In the ongoing war for our attention, books are losing. Badly.
That's not new. It's well-known that most people prefer TV shows to tomes. The U.S. Bureau of Labor Statistics has been tracking how Americans spend their free time since 2003, and, on average, we spend more than two hours each day watching TV — and only 19 minutes reading.
So to get modern readers' attention, some publishers are taking a cue from Charles Dickens and releasing their books in installments. A company called Serial Box (because what bookworm doesn't love a pun?) is leading the charge by blending 19th-century serial publishing with 21st-century TV script writing.
Here's how it works: Serial Box releases what it has dubbed an "episode" of each book every week for 10 to 16 weeks, or a "season." Each episode, in e-book or audiobook form, is 40 minutes long. That's a little less than the average American's commute time to and from work, according to the U.S. Census Bureau's 2014 American Community Survey, and, coincidentally, the same length as your typical hourlong TV show sans the commercial breaks.
In an interview with NPR, Serial Box founder Molly Barton explained, "We're not just chopping up novels and sending out chapters." The company uses a team of writers to flesh out a season — not unlike a TV program.
It's a novel idea to get people reading more, well, novels.
But it also seems unlikely to lure serious TV junkies away from the screen. In 2014, the Pew Research Center found that nearly a quarter of Americans didn't read a single book during that year. No paperbacks. No Nooks. No books on tape.
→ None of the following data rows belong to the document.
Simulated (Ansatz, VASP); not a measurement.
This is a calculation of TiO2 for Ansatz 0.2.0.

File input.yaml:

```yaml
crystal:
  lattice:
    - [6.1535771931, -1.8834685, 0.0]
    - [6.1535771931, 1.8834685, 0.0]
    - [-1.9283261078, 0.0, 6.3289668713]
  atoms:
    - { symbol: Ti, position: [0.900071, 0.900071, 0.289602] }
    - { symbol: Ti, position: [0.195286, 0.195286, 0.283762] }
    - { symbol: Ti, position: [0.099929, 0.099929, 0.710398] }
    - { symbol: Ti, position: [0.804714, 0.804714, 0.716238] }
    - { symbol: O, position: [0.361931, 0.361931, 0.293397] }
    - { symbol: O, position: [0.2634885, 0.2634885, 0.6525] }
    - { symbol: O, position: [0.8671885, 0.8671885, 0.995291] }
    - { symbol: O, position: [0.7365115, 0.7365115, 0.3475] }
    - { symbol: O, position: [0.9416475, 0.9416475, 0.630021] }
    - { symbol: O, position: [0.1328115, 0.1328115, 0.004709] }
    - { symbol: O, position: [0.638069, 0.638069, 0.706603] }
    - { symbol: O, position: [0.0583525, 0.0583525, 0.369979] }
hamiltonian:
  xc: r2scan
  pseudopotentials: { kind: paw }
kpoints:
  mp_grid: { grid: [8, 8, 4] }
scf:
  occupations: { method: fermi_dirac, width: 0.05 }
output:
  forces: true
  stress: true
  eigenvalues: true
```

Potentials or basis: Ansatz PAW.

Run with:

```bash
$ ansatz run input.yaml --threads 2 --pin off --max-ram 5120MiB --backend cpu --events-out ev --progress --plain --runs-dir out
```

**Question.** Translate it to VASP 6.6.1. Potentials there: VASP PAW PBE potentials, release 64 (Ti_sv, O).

Don't panic yet for the fate of literature. Pew also found that, on average, Americans read 11 books per year. That means those who do regularly read, don't just nibble at books — they devour them. And all of these statistics on the American reader have been fairly consistent since the rise of smartphones and Netflix. It's not as if we're witnessing the slow death of the bibliophile. Readers are fairly set in their habits — which could present Serial Box with a problem as it tries to lure new consumers.
See, Serial Box wants to be the "HBO of books." You've heard of binge-watching? Serial Box is aiming for binge-reading.